Wales’ plans for a new area-based Basic Payment Scheme (BPS) are in turmoil after a controversial plan to pay upland farmers just €20/ha (£15.80/ha) were scrapped by the Welsh government.
A judicial hearing initiated by a group of farmers calling themselves Fairness in the Uplands was due to take place on Friday (12 December) but at the eleventh hour the Welsh government agreed to quash regulations that defined Wales’ BPS payment regions.
The challenge centred on a so-called moorland line drawn at 400m. Farmers with land above the line would have received just €20/ha (£15.80/ha) while those below the line would have been paid €200/ha (£158/ha).
Questions are now being asked about the future of the new payment scheme.
“This risks degenerating into a shambles and will be a huge blow to the Welsh government’s credibility,’’ said Plaid Cymru agriculture spokesperson Llyr Gruffydd.
He said the decision would have “far-reaching consequences’’. “Whilst it will be a welcome Christmas present for some, it will raise questions about the implementation of the area-based basic payment scheme in Wales.’’
Deputy farm minister, Rebecca Evans, admitted that the payment rates for land in moorland regions had been contentious but insisted those rates were based on the productivity of land.
“This risks degenerating into a shambles and will be a huge blow to the Welsh government’s credibility.”
Llyr Gruffydd, Plaid Cymru
“From an early stage it was apparent that the required move to an area-based Basic Payment Scheme with common area rates would mean that some recipients would receive higher payments and some lower than had previously been the case through the Single Payment Scheme,’’ she said.
The legal challenge had, however, shown that some land below 400m would have the character of moorland but would have received the higher payment. The concept of the moorland payment region was therefore flawed.
“We have accepted this and all parties have agreed to the making of a consent order by the court quashing the regulations that define the BPS payment regions,’’ said Mrs Evans.

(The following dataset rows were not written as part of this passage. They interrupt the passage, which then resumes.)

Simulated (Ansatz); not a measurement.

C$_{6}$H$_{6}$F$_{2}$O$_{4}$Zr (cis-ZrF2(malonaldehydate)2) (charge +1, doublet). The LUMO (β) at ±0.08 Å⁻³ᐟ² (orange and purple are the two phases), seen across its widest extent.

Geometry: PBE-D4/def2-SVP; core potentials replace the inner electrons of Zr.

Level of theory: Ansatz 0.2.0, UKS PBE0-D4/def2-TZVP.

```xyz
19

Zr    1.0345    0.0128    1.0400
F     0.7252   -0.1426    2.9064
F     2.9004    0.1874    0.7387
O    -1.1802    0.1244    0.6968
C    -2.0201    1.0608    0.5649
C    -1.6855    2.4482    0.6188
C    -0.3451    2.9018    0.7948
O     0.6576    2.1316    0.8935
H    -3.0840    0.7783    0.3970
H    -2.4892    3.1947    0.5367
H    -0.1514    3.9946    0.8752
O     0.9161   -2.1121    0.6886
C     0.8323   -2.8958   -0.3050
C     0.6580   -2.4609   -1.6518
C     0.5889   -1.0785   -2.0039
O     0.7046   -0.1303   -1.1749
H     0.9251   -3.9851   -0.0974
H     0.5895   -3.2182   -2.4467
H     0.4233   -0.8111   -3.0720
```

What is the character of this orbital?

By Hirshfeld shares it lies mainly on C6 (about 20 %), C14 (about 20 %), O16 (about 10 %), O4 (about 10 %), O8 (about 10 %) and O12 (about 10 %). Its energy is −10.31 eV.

“I will now be considering the options available to the Welsh government, which I will consult on, and which will be subject to approval by the European Commission.
Farmers who had appealed against their moorland classification will now have any fees they incurred reimbursed by the Welsh government.
It now looks likely that the government will launch a further consultation on options for the BPS payment regions and payment rates.